March 3 I have spent another morning working on a new video for World Malaria Day, featuring Drs. Regine and Andrew of the Clinique Herve Morand here in Yenzi. The video is an interview by Ghislain about precautionary measures for the local and expatriate community to reduce malaria exposure. It is a new skill set for me and I am excited to learn film-making techniques and editing procedures. But my desk sits beneath a picture window and the beautiful day unfolding proves irresistible and so by 12:30 I am bicycling back to the Ozouga forest to poke around in a new location I hiked last Wednesday with Angelique, a friend from Holland visiting my neighbor Jasmine.

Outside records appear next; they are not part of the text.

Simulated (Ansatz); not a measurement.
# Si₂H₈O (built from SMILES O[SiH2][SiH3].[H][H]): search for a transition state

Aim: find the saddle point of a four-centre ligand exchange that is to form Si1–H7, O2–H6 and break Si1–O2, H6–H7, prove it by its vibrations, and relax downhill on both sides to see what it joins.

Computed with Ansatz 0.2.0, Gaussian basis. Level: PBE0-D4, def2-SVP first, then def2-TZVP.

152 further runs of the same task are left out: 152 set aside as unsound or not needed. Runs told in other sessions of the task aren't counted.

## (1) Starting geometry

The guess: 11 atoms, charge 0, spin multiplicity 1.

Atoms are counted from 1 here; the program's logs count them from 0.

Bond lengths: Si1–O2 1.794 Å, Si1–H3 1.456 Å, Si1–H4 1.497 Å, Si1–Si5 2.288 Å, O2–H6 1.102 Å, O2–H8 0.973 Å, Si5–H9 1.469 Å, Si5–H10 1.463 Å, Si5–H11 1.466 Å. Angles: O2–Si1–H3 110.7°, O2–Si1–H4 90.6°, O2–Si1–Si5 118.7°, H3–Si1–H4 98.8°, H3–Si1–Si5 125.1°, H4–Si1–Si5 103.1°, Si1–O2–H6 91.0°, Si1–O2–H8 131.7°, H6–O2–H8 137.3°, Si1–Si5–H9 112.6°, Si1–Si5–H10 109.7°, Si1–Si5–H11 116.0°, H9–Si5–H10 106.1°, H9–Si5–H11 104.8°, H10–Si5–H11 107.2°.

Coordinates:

We had discovered a few large trees that would be a nice addition to my photographic adventure in the forest. The Ozouga forest walk is becoming popular here in Gamba and members of the PhotoClub have been signing on for the walk. By the time I reach the forest today, the sun is steaming hot and the near 100 percent humidity inside the forest soaks clothing and skin. The forest is sleepy in the afternoon heat, occasionally disturbed by the distant coughing alarm of mangebeys and the lazy chirping of crickets. The accumulation of leaves on the forest floor glisten like wet leather. I move along the trail nearly silent in the muffling humidity, passing under a troop of putty-nose monkeys that, rather than hiding in alarm, move slowly overhead, pausing to watch my progress with curiosity. By 4pm the clouds have returned and a distant rumble of thunder suggests an approaching storm. The forest is now becoming too dark under the building clouds to consider more photographs, and so I work my way to the savanna and out into a refreshing breeze. Two sets of recent buffalo tracks follow the forest edge, possibly from the night before. I stop to make some photographs near a set of water pockets, finally returning to my bike by 5:30.
Back on the tarmac, I am biking through a forest pass and there is a sudden confusion of putty-nosed monkeys chipping and scuttling through the trees in the middle of which a palm-nut vulture lobs into the air space above the road, a striking mosaic of black and white plumage chopping heavy through the air. Gathering speed, it gains distance ahead of me and eventually veers across the road to disappear through a forest opening.
As the day slides into evening, I pass a narrow savanna and pedal through another forest fragment, trees closing in on my left, the end of the quiet Gamba airstrip approaching on my distant right. A rustling of leaves and snapping limbs captures my attention as I pass a stand of trees twenty-five metres to my left. I see movement, leaves flashing along a limb flexing six metres above the forest floor, and now I make out a body of long, thick, grizzled-black hair traversing a horizontal limb. I stop immediately for a better view, and see what looks like two animals moving in synchronicity. Before my eyes the movements merge and I see the muscled haunches of a gorilla, its feet wrapped securely around a limb bending precariously under its weight. A surprisingly long arm, dripping with shocks of hair reaches for the tree trunk, its large, vaulted head and penetrating eyes turn my way and in one fluid motion the gorilla swings from limb to trunk, descending the six metres in a fraction of a second, eyes flashing and a snarl hurled my way to signal his displeasure that I have caught him out in such a visible location. He crashes back into the shadows of the forest, stopping momentarily, the forest suddenly still as a photograph in the heavy evening air, then resumes his retreat as the crunching of limbs and leaves fade into the forest. I’m left breathless, blinking in disbelief at such an incredibly fortunate sighting.